Puzzled by code pages

Sat May 15 15:31:26 EDT 2010

"Adam Tauno Williams" <awilliam at whitemice.org> wrote in message 
news:1273932760.3929.18.camel at linux-yu4c.site...
> On Sat, 2010-05-15 at 20:30 +1000, Lie Ryan wrote:
>> On 05/15/10 10:27, Adam Tauno Williams wrote:
 [snip]

> Yep.  But in the interpreter both unicode() and repr() produce the same
> output.  Nothing displays the accented character.
>
> h = codecs.open('file.txt', 'rb', encoding='iso8859-2')
> data = h.read()
> h.close()
> str(data)

Here you are correctly reading an iso8859-2-encoded file and converting it 
to Unicode.

Try "print data".  "str(data)" converts from Unicode strings to byte 
strings, but only uses the default encoding, which is 'ascii'.  print will 
use the stdout encoding of your terminal, if known.   Try these commands on 
your system (mine is Windows XP):

>>> import sys
>>> sys.getdefaultencoding()
'ascii'
>>> sys.stdout.encoding
'cp437'

You should only attempt to "print" Unicode strings or byte strings encoded 
in the stdout encoding.  Printing byte strings in any other encoding will 
often print garbage.

[snip]
> I think I'm getting close.  Parsing the file seems to work, and while
> writing it out does not error, rereading my own output fails. :(
> Possibly I'm 'accidentally' writing the output as UTF-8 and not
> ISO8859-2.  I need the internal data to be UTF-8 but read as ISO8859-2
> and rewritten back to ISO8859-2 [at least that is what I believe from
> the OpenStep files I'm seeing].

"internal data" is Unicode, not UTF-8.  Unicode is the absence of an 
encoding (Python uses UTF-16 or UTF-32 internally, but that is an 
implementation detail).  UTF-8 is a byte-encoding.

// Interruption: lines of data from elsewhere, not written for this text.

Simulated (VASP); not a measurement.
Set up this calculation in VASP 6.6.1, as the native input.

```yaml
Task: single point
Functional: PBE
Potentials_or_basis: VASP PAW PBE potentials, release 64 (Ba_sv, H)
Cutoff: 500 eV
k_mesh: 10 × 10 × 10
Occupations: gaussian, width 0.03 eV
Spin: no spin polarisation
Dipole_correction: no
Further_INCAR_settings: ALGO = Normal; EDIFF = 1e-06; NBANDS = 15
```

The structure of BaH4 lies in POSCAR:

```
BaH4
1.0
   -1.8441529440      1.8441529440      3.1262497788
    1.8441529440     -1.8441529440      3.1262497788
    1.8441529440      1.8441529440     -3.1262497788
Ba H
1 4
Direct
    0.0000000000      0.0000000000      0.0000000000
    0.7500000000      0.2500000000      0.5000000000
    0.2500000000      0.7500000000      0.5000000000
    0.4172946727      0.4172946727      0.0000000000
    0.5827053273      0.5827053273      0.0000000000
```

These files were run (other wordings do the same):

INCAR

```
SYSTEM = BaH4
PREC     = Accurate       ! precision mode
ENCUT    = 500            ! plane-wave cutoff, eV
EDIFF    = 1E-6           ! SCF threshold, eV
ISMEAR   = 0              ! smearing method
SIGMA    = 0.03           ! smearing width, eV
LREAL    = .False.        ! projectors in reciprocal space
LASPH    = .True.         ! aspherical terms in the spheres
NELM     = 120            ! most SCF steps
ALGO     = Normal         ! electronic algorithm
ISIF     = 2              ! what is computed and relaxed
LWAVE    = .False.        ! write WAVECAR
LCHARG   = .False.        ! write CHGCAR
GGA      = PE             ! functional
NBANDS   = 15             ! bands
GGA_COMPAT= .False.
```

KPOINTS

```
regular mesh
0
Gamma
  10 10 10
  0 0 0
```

If you actually need the internal data as UTF-8 (maybe you are working with 
a library that works with UTF-8 strings, then:

>>> f = codecs.open("in.txt", 'rb', encoding="iso8859-2")
>>> s = f.read()  # s is a Unicode string.
>>> s = s.encode('utf-8') # now s is a UTF-8 byte string
>>> f.close()

(process data as UTF-8 here).

>>> s = s.decode('utf-8') # s is Unicode again.
>>> f2 = codecs.open("out.txt", 'wb', encoding="iso8859-2")
>>> f2.write(s)
>>> f2.close()

Note you *decode* byte strings to Unicode and *encode* Unicode into byte 
strings.

-Mark